Charles,

The other "advantage" I have been told about Nstreme is it incorporates the equivalent of ARQ into the protocol.

The other hidden advantage is it makes it impossible for people to sniff the air for my signals unless they are using another MT with Nstreme box. :)

Travis
Microserv

Charles Wu wrote:
Hi John,

Right or wrong, in the context of throughput efficiency, the documentation I
have seen regarding N-stream leads me to believe that frame concatenation is
the main method utilized by the protocol.  Would you care to
expand/enlighten further (I am sure there are a lot of other inquisitive
types like me who like to know how the insides of their "black box" ticks =)

-Charles

P.S. -- I think you took my comments out of context -- I am by no means
implying that Mikrotik is a "bad" solution -- in fact, I personally happen
to like it a lot

-------------------------------------------
CWLab
Technology Architects
http://www.cwlab.com 



-----Original Message-----
From: [EMAIL PROTECTED] [mailto:[EMAIL PROTECTED]] On
Behalf Of John Tully
Sent: Thursday, June 22, 2006 1:30 AM
To: WISPA General List
Subject: RE: [WISPA] frame size and fps - was OT: about 70Mbps for under $
6K


Charles,

Usually I don't reply to 'opinions' like this.  But, you have written 
things that you know nothing about and acted as if you are an authority on
it.

Concerning our Atheros wireless support.  We were one of the first 
companies to ever support the Atheros for WISP systems in year 2000, 
we supported the AR5000 5GHz only card.  Before that we supported the 
RadioLAN in 5GHz.  We have written our drivers from the datasheet 
up.  If you take a close look, you will see allot of wireless 
features that are unique -- such as dual Nstreme, wireless sniffer, 
WPA2 with local keys...  It is up too the customers to decide how 
good they think the system is.

John
www.mikrotik.com


At 01:16 AM 6/22/2006, you wrote:
  
Hi Stephen,

Regarding performance gains, it is worth defining what is meant by that 
term, as it can be vague and extremely misleading

For example, if my solution required a router, the fact that Mikrotik 
had built in routing, while Alvarion did not, could be interpreted just 
as much as being a "performance gain" as Alvarion being (according to 
Tom D) more "interference resistant" than Mikrotik

In our context, I was referring to specifically the wireless context

    
>from a wireless standpoint, Mikrotik hasn't done anything IMO 
  
extraordinary (at least they have HAL access though =) -- testing raw 
aggregate throughput on Mikrotik point-to-point systems yields 
generally similar throughput and packet per second numbers as "stock" 
11a solutions -- now Nstream does offer some nifty features, but those 
are more upper MAC related (e.g., polling to solve contention-based MAC 
allocation)

This isn't meant to say that Mikrotik has a bad wireless driver, 
rather, IMO, Mikrotik's value-add is more its integration of multiple 
features (that many other products don't support)
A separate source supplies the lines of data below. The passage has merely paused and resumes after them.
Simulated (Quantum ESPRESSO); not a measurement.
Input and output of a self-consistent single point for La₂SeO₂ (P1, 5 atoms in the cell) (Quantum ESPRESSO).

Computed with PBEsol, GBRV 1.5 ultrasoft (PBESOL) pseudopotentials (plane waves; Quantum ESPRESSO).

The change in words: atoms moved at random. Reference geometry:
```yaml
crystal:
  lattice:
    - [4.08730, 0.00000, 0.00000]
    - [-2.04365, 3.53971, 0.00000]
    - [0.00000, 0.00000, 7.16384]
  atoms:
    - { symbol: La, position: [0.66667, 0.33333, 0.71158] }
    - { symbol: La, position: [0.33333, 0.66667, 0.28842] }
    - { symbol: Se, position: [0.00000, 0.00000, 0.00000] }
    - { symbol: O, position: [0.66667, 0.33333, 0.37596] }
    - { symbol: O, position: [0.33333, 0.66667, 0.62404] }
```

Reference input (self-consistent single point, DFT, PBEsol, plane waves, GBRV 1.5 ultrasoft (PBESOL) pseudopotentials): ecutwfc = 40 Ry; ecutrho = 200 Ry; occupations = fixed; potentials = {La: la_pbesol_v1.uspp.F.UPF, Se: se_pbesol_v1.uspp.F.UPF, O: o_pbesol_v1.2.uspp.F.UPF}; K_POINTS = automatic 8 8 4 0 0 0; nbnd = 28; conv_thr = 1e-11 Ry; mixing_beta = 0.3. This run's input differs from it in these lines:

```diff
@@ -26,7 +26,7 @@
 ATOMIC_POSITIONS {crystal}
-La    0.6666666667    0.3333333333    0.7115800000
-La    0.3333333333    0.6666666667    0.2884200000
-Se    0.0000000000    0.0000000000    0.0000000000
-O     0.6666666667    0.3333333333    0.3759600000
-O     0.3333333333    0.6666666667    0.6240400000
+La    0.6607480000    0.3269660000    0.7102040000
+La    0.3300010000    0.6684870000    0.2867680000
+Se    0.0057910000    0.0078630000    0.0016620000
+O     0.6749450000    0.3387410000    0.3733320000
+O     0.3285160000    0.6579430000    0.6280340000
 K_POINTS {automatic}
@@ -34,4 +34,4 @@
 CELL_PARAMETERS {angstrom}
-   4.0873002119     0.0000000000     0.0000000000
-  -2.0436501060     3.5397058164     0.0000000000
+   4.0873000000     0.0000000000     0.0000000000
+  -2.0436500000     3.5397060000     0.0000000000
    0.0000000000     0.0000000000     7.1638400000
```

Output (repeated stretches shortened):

On the other hand, others, like Alvarion, Trango and Star-OS (we 
haven't finished testing Star-OS yet) -- have spent more effort diving 
into the HAL and RF hardware portion (in the case more so for Alvarion 
& Trango than Star-OS, which still utilizes cheap(er) off-the-shelf 
mini-PCIs) to optimize Rf & throughput performance of their Atheros 
based systems

On a 11a chipset, Trango gets ~40 Mb, Alvarion gets ~30 Mb (though this 
may be changing w/ their new v4.0) and StarOS *supposedly* gets ~30 Mb

That said, then there's the question of user need -- am I willing to 
sacrifice an additional 20-30% bandwidth efficiency and save additional 
$$$$ in exchange for having a lot of other built-in nifty and useful 
features?

-Charles




-------------------------------------------
CWLab
Technology Architects
 <http://www.cwlab.com/> http://www.cwlab.com

-----Original Message-----
From: [EMAIL PROTECTED] [mailto:[EMAIL PROTECTED]] On 
Behalf Of Stephen Patrick
Sent: Tuesday, June 20, 2006 2:45 PM
To: 'WISPA General List'
Subject: RE: [WISPA] frame size and fps - was OT: about 70Mbps for 
under $ 6K



Hi there,

Not detracting from this great debate, but I'd have to make some 
Mikrotik comments at this point. We use their OS in our radios and the 
"end product" we have on the market does out-perform several well-known 
brands in terms of many parameters including throughput, stability and 
RX sensitivity.

The "extras" (essentials for some customers) i.e. L3 features, wireless 
extensions, security add huge value and reduce total network cost as 
"extra boxes" suddenly vanish.

Shameless plug, we not only offer completed products with warranty but 
training and full tech support (not the "e-mail us" variety: real 
people to speak to, on-site presence when it matters, etc).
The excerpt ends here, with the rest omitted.